The bottom line is that the personal details of any applicant’s life – be it family, religious, sexual preference, etc. has no bearing on their ability to do the job. Anything having to do with any personal information is just inappropriate to bring up in an interview and ultimately does more damage than good.
Many employers begin asking about marriage and children because the behavior of a past employee, but again, this is unfair. Simply because one employee did not work out in the past and used their role as a parent as the reason for this is no reason to assume another parent would behave the same way.
2. Don’t ask if they belong to “organizations.”
Certainly you may need to know about their involvement and membership in professional organizations, but be specific in your inquiries. If you work in the healthcare industry, it’s very appropriate to inquiry if a candidate is a member of the American Nurses Association for a specific role.
The danger comes up when you start talking about other organizations. In essence, if a candidate discloses they are a member of some social or other organization, this could be seen as a “label” that could be argued in a court of law was used to discriminate against the candidate. To be safe, only ask about membership to specific organizations and use qualifiers like “professional” and “industry” to ensure your inquiries could not be taken for inquiries about different types of organizations.

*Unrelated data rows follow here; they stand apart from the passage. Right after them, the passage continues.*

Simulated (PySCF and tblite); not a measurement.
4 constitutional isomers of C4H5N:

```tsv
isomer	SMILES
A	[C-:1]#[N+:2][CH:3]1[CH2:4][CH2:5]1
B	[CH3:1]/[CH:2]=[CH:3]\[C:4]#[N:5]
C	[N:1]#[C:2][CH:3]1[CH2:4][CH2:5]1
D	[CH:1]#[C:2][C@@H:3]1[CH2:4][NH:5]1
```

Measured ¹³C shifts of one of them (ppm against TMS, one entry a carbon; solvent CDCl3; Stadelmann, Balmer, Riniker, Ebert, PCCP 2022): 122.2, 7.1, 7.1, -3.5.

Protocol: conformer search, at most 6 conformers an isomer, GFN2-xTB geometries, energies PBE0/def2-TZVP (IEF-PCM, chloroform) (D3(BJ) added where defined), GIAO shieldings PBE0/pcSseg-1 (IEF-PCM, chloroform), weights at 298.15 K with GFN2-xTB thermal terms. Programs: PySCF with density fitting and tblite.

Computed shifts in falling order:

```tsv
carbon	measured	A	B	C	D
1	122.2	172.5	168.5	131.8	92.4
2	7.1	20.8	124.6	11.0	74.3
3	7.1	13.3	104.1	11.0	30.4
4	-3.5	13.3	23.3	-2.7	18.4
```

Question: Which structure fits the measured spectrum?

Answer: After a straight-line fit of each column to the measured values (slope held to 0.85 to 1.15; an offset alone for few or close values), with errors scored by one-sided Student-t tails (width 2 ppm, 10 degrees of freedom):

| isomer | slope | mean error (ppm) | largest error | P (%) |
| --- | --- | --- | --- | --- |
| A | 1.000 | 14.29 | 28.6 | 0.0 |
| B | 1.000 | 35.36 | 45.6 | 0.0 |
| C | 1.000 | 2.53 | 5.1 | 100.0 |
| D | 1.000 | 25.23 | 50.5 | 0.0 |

3. Don’t ask their nationality, race, or religion.
Though this may seem obvious anymore, asking about such things is a direct violation of the federal Equal Opportunity Act. This act specifically states an employer cannot deny employment to any person due to gender, age, creed, race, or nationality.
Additionally, don’t ask questions that could make it look like you are discriminating against physical issues like age or disability. If you need to find out if a candidate is “of legal age to perform the job and physically capable of doing it,” ask them with that phrasing – be specific. When discussing such things, avoid doing anything that could “label” the candidate. This is the type of thing that could lead to discrimination litigation.
4. Don’t ask what their greatest weakness is.
This is one of those interview questions that has been around a long time. It’s become formulaic. Just use Google for a second and you can see all kinds of stock answers to this question. Anymore, all you are finding out is how experienced at interviewing a candidate.
This question just wastes time and doesn’t reveal anything helpful. Instead, ask questions relevant to the job at hand that speak to their ability to perform in the environment they would be placed in.
5. Don’t ask any “creative” logic questions.
This is one of those strange phenomenon that has crept up recently due to the success of certain internet startups that do things differently. Perhaps the most well-known example of a business using crazy interview techniques and questions is Google. They ask candidates crazy questions about aspects of American culture, give them logic tests, and other things completely unrelated to the job function they will be doing.
It might be tempting to look hip and implement interview techniques like this, but the bottom line is such tactics give you little to no information about a candidate’s viability in their new work environment. It ultimately wastes time and, unless you are one of the biggest companies in your industry like Google, it will ultimately drive off seriously minded professionals who are likely the very candidates you want to attract.
6. Don’t ask if they’ve been arrested.
There’s a very important legal distinction between an arrest and a conviction. As the law states, all individuals are innocent until proven guilty with a conviction. That means a person’s arrest record has no real bearing on their job status.
While it’s standard to include questions about felony convictions, the Equal Employment Opportunity Commission has made it clear that using any such conviction as basis to turn down an applicant protected by Title VII is considered discrimination.
To Sum it up…
The interview process should be straightforward and on the table. You should focus on the job and its functions, and examine candidates based upon the type of addition they’d make to your professional team and skill set.
Evaluate candidates based upon how they present themselves – how they speak, their professional appearance, and their past experiences. Follow up on resumes to ensure candidates are honest before trusting them with a position on your team.
1. Don’t ask any questions that could be construed as “labeling” a candidate as this could easily be construed as discrimination.
2. Don’t ask needless questions that waste time and don’t give the proper insight you need into the candidate.